On 10/15/2018 01:37 PM, Khalid Aziz wrote:
On 09/24/2018 08:45 AM, Stecklina, Julian wrote:
I didn't test the version with TLB flushes, because it's clear that the
overhead is so bad that no one wants to use this.
I don't think we can ignore the vulnerability caused by not flushing
stale TLB entries. On a mostly idle system, TLB entries hang around long
enough to make it fairly easy to exploit this. I was able to use the
additional test in lkdtm module added by this patch series to
successfully read pages unmapped from physmap by just waiting for system
to become idle. A rogue program can simply monitor system load and mount
its attack using ret2dir exploit when system is mostly idle. This brings
us back to the prohibitive cost of TLB flushes. If we are unmapping a
page from physmap every time the page is allocated to userspace, we are
forced to incur the cost of TLB flushes in some way. Work Tycho was
doing to implement Dave's suggestion can help here. Once Tycho has
something working, I can measure overhead on my test machine. Tycho, I
can help with your implementation if you need.

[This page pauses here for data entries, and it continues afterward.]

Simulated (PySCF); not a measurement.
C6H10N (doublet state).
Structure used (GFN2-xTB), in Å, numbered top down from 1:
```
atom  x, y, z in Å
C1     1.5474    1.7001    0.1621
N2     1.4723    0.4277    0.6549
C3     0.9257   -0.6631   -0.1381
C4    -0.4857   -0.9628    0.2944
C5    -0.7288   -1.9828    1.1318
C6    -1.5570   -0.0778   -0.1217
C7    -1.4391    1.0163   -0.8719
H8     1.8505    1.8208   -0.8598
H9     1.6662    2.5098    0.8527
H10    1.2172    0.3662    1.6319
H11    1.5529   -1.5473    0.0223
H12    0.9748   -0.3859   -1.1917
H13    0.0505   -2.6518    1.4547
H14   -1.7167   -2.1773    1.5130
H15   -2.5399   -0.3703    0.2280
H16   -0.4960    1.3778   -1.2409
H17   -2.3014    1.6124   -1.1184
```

I looked at Tycho's last patch with batch update from
<https://lkml.org/lkml/2017/11/9/951>. I ported it on top of Julian's
patches and got it working well enough to gather performance numbers.
Here is what I see for system times on a machine with dual Xeon E5-2630
and 256GB of memory when running "make -j30 all" on 4.18.6 kernel
(percentages are relative to base 4.19-rc8 kernel without xpfo):
Base 4.19-rc8 913.84s
4.19-rc8 + xpfo, no TLB flush 1027.985s (+12.5%)
4.19-rc8 + batch update, no TLB flush 970.39s (+6.2%)
4.19-rc8 + xpfo, TLB flush 8458.449s (+825.6%)
4.19-rc8 + batch update, TLB flush 4665.659s (+410.6%)
Batch update is significant improvement but we are starting so far
behind baseline, it is still a huge slow down.
--
Khalid